This dish reminds me of Elizabeth Gilberts, Eat, Pray, Love; wherein she avers, ” ‘Parla come mangi’, It means ‘speak the way you eat’ or in my personal translation ‘say it like you eat it’. It’s a reminder that when you are making a big deal out of explaining something, when you are searching for the right words – to keep your language direct and simple, don’t make a big production out of it, just lay it on the table”. Jal-Farezi is that kind of dish. Next time when you make it for a casual dinner or formal, just let the dish do the talking.
The Indo-Pak Cuisine is extremely rich in innovation and diversity of flavours. It is an amalgamation of global flavours fused in the Asian cooking frame. You would come across dishes like Singaporean Rice, Thai Rice, Asian Spaghetti, Chinese Fries Rice infused with cumin, Shawarma made with Asian spices, Tikka Casserol, Tandoori Pasta, Spicy Zinger Burger, Tikka Brioche, Asian Ruzbukhari and the list is endless. All the dishes such extracted from various cuisines and infused with Asian flavours, though sound eccentric but are a kick of flavours. Asian dishes are like that I suppose, you give us Thai, Chinese, English or any other cuisine for that matter and we will know how to infuse it with Asian spices. The interesting thing is, no such dishes exist in their original home cuisine. Personally, I think this is the zenith of Asian Cooking; the fusion of various cultural flavours fraternize on excellent terms with one another and brilliantly intermingle to form a sterling of a dish.

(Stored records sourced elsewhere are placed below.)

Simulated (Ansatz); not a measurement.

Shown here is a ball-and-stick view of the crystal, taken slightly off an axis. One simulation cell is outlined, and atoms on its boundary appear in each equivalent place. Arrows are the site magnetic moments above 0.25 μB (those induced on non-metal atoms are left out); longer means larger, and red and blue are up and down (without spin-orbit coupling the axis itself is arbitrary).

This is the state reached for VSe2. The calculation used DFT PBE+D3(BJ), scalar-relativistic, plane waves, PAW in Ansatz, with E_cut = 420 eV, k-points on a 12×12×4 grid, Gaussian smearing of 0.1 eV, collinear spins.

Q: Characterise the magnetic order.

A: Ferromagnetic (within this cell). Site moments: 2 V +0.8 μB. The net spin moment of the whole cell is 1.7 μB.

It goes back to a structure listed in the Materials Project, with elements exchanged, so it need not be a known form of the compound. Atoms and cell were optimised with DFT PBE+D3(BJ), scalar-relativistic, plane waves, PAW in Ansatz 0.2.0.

Beef Al-farezi is one such dish. It is a brilliant take on the famous Indian-Chinese dish “JalFarezi” where chicken is fried in a garlic, cumin and nigella seed infused oil along with Green Bell Pepper, Onions and Fenugreek leaves. It holds a piquant flavour and is served with Omelette. The hotness of the flavour comes from the Red Chilli Flakes and the chilli garlic sauce and is perfectly balances with the sweetness of the Tomato and Bell peppers. For me, I love the hint of fenugreek leaves in the flavour. It gives the dish an earthy flavour.
The word “Jhal” in Bengali means Hot but the origin of the dish wasn’t in Bangladesh rather it was in the British Raj (Empire). I wouldn’t be wrong to say that Jalfarezi has insinuated it’s way into the hearts of British. Every Retailer in England carries the pre-packed Jalfarezi Masala. Back in its old day during the British regime in India, the British would curry up cold pieces of meat with onions and chillies infused with Indian spices, for the love of it’s flavours, wholsomeness and budget friendly aspects. It was during that time that in the Middle-class English Kitchens, this infamous dish Jalfarezi, was firmly established as an integral part of the Biritsh Cuisine landscape and later became a part of the Chinese-Indian Culinary frame. Hence, now anyone can understand why the English Ga-ga over this immaculate sapid dish.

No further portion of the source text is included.